Tuesday, November 2, 2010

Powerless


It’s a funny feeling when you arrive home in the dark, flip the switch in the kitchen … and nothing happens. You flip the switch again, although you know perfectly well that’s not how a switch works. Then everything changes—inside your head.

The power is out.

You pull the flashlight from the drawer, dig some candles out of the closet, find the matches (same drawer) and begin to illuminate the place. Getting a little classier, you find some taller bee’s-wax candles, put them in candleholders. Suddenly it occurs to you that a mirror might be useful, though none are near at hand.

Your wife arrives home from yoga to find the living room bathed in candlelight. How enchanting! You’re such a dear.

The next morning, you look out the bedroom window to see that the cedar tree which has shielded the yard for thirty years is taking a siesta on the neighbor’s garage. The temperature hasn’t dropped much yet—it stands at 62 degrees—but it will.
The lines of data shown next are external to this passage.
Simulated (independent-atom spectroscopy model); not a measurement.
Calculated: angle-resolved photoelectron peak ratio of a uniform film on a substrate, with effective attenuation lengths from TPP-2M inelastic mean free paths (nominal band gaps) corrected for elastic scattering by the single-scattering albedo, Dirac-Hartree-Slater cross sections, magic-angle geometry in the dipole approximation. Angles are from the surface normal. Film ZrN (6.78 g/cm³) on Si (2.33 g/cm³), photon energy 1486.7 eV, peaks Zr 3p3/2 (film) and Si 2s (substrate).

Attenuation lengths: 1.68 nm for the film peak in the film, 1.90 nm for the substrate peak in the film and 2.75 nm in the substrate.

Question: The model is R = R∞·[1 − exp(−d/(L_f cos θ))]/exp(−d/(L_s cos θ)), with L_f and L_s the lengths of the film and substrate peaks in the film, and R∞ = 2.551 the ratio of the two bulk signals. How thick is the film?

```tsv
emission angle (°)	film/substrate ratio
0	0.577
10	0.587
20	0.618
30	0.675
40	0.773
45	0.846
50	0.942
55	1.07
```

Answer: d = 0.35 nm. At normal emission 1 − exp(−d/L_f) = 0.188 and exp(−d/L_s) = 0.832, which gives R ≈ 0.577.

The computer is down (Duh!). It’s impossible to get to your files, and you spend the day sitting beside the super-efficient Jøtul stove (a phrase which may not mean much to the younger generation) reading a Spanish novel—The Wrong Blood by Manuel de Lope. No music to listen to. Just the howl of the wind and the occasional snap of a wind-driven branch against the sliding doors that open out to the deck.

By noon you’ve moved most of the food in the fridge into coolers that are sitting just outside that door. The spanikopita and pot pies in the freezer will get eaten tonight. Frozen cranberries? Might as well toss them, don’t you think? There are now several power cords running across the street from neighbor to neighbor—they have power over on that side-although you haven’t been included in any such arrangement. Well, you never asked.

A brief visit to the library with the laptop to check for urgent emails proves fruitless. (Let's face it--you're bored. You never get urgent emails.) Along the way you notice that you feel like a cripple when you’re at home, but everything’s suddenly fine the minute you leave the house. Your neighbor stops by at dusk to find out if your power is still out. His house is down to 40 degrees, he says.

Later that night, returning home from a heated racquetball match, you ponder the logistics of taking a shower in the dark. (Important meeting tommorrow, don't you know?) Will the water still be hot? But the lights at the end of the block are on, your next-door neighbor’s light is on … your lights are on!

Now what are we going to do about that tree?